Nigeria, the champions of the continent

SUNDAY BEST: Nigeria's goal scorer Sunday Mba kicks the ball during their Africa Cup of Nations final match against Burkina Faso at the National Stadium in Johannesburg last night . Photo: REUTERS
SUNDAY BEST: Nigeria's goal scorer Sunday Mba kicks the ball during their Africa Cup of Nations final match against Burkina Faso at the National Stadium in Johannesburg last night . Photo: REUTERS

NIGERIA are the champions of the continent and worthily so after a tense and tactical 1-0 Africa Cup of Nations win against gritty Burkina Faso in the final here last night.

The young and hungry Super Eagles added to the titles won by the generations of 1980 and 1994.

Two worthy finalists produced an intriguing final. Nigeria dominated the first half and took a deserved lead through Sunday Mba five minutes before the break.

Burkina Faso's achievement in reaching the final at the expense of Zambia, Togo and Ghana was remarkable enough. But the Stallions were not content to rest on their laurels and pushed strongly for an equaliser against a more cautious Super Eagles in the second 45 minutes.

Stephen Keshi's men responded by dealing calmly with most situations that did arise at the back. And Nigeria always looked capable of producing a second goal on the counter-attack.

Thirteen of Nigeria's squad are under the age of 24. Bolstered by whatever talent is still to emerge from the 170million-population country, this team certainly appears to have the potential to fill the void left by Egypt, Cameroon and Ivory Coast and dominate African football. The overturned suspension for winger Jonathan Pitroipia meant Burkina Faso coach Paul Put was able to keep the same line-up from the one that should have won in normal time in their semifinal against Ghana.

Keshi was forced to make one change, and a big one - tournament joint-top scorer Emmanuel Emenike was unable to recover from a thigh injury. Uche Ikechukwu came into the centre of Nigeria's forward line, with Brown Ideye moving to the right and Victor Moses, who did overcome an ankle concern, remaining on the left.
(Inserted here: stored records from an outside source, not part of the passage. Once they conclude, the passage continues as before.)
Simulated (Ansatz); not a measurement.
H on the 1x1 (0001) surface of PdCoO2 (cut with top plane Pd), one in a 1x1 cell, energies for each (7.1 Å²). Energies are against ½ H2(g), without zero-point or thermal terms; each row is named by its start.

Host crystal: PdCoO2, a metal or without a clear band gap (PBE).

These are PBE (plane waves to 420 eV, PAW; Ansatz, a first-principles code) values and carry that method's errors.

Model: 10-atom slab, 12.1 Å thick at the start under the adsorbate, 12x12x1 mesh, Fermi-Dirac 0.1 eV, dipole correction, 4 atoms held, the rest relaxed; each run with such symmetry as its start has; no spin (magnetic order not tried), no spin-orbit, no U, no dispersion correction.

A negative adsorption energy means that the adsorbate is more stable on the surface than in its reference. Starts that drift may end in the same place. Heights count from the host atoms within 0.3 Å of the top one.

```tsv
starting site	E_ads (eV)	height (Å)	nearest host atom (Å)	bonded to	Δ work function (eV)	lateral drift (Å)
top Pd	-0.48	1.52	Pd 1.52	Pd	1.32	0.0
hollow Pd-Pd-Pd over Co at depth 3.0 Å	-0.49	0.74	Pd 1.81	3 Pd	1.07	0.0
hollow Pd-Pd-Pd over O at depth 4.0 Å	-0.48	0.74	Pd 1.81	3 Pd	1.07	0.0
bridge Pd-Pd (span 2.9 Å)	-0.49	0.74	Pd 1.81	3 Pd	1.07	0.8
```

Nigeria's pace and guile of their front three always seemed likely to trouble even a Burkina Faso defence that had yielded just two goals in the competition. From the seventh minute, when Moses's free-kick was powerfully headed over by Ideye, the Super Eagles unsettled the Stallions at the back.

Ideye should have opened the scoring in the 10th minute when goalkeeper Daouda Diakite came and missed and the Nigeria striker volleyed over an open goal.

A solitary free-kick that streaked past keeper Vincent Enyeama's upright was against the tide for Burkina Faso.

In the 40th Nigeria had the lead from Mba, scorer of a spectacular winner against Ivory Coast in the semifinals. The midfielder collected the ball outside the penalty box after a shot from Moses was blocked, took two touches on the bounce into the box and stabbed a volley past Diakite.

Keshi then brought on the pacey Musa Ahmed soon after the break to try to ram home his side's advantage.

Ideye's shot from a tight angle was touched out by Diakite, then Aristide Bance got a header from a free-kick that went straight at Enyeama.

Burkina Faso had not reached their first final to roll over, and Nigeria found themselves absorbing pressure. Mba tripped over himself when a clinching goal seemed on the cards and Nigeria almost paid for it, as substitute Wilfried Sanou's shot skidded across goal from the counter-attack.

But, as a champion team should, for the last half-hour Nigeria did shut Burkina Faso out.